Despite being lauded for design, Apple is the reigning champion in this field, producing a conga line of skeuomorphs that are by turns baffling and annoying. Its iPhone app, Find My Friends, includes astonishingly ugly, faux stitched leather that wastes screen space. On the new iCal for the Macintosh, things are odder yet: when you page forward, the sheet for the previous month rips off and floats away, an animation so artless you’d swear it was designed personally by Bill Gates.

As a Mac user, I too find paging through iCal annoying as hell. Thompson ends the article by completing the thought above:

And if you really need to flip paper pages on your calendar? Buy a handmade one—and hey, get some nice-quality pencils. Let paper work like paper and screens like screens.

Skeuomorphs aren’t all bad. There are times when they can be used, as N. Katherine Hayles explains, as “threshold devices, smoothing the transition between one conceptual constellation and another.” You might argue that by making dashboard gauges look like those on cars, we’re making it easy for people to use performance monitoring displays. It is certainly true that experience driving a car has already taught you how to read them. That would be a good argument if it took days or even hours to learn how to read more informative forms of display, but this is hardly the case. For example, a bullet graph, which was specifically designed for performance monitoring dashboards takes approximately one minute to learn how to read. One minute of learning is a small price to pay for a lifetime of better information more efficiently acquired.
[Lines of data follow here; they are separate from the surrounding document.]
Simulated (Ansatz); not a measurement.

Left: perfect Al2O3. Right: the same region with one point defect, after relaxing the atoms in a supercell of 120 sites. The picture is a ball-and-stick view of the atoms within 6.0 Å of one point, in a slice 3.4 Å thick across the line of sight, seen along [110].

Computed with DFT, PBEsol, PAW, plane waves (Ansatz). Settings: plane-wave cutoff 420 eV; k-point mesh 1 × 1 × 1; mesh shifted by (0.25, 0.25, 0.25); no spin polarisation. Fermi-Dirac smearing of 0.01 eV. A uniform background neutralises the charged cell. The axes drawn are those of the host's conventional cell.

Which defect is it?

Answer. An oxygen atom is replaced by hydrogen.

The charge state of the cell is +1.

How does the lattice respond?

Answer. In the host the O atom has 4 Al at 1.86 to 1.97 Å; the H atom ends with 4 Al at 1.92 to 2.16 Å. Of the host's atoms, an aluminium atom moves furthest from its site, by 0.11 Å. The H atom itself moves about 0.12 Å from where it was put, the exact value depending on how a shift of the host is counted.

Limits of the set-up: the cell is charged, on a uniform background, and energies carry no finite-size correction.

If you’re good at your job and care about it, you want to be fully informed. You’re not an idiot, so don’t put up with dashboards that treat you like one. Demand the information that you need displayed to the level of your ability.

12 Comments on “Control vs. the Illusion of Control: Which Works for You?”


By Andrew. October 24th, 2012 at 8:43 am

It seems there is another reason for these displays, particularly the shiny, realistic-looking gauges: hubris. Some designers just can’t resist the opportunity – it’s like they are compelled to make their graphics look as fancy as possible.

By Dave. October 24th, 2012 at 11:20 am

Isn’t the point that car dashboards are designed for continuous monitoring where the drivers actual focus is going to be on the road. That is they are there to be glanced at periodically. The driver has little to no opportunity for absorbing any more information.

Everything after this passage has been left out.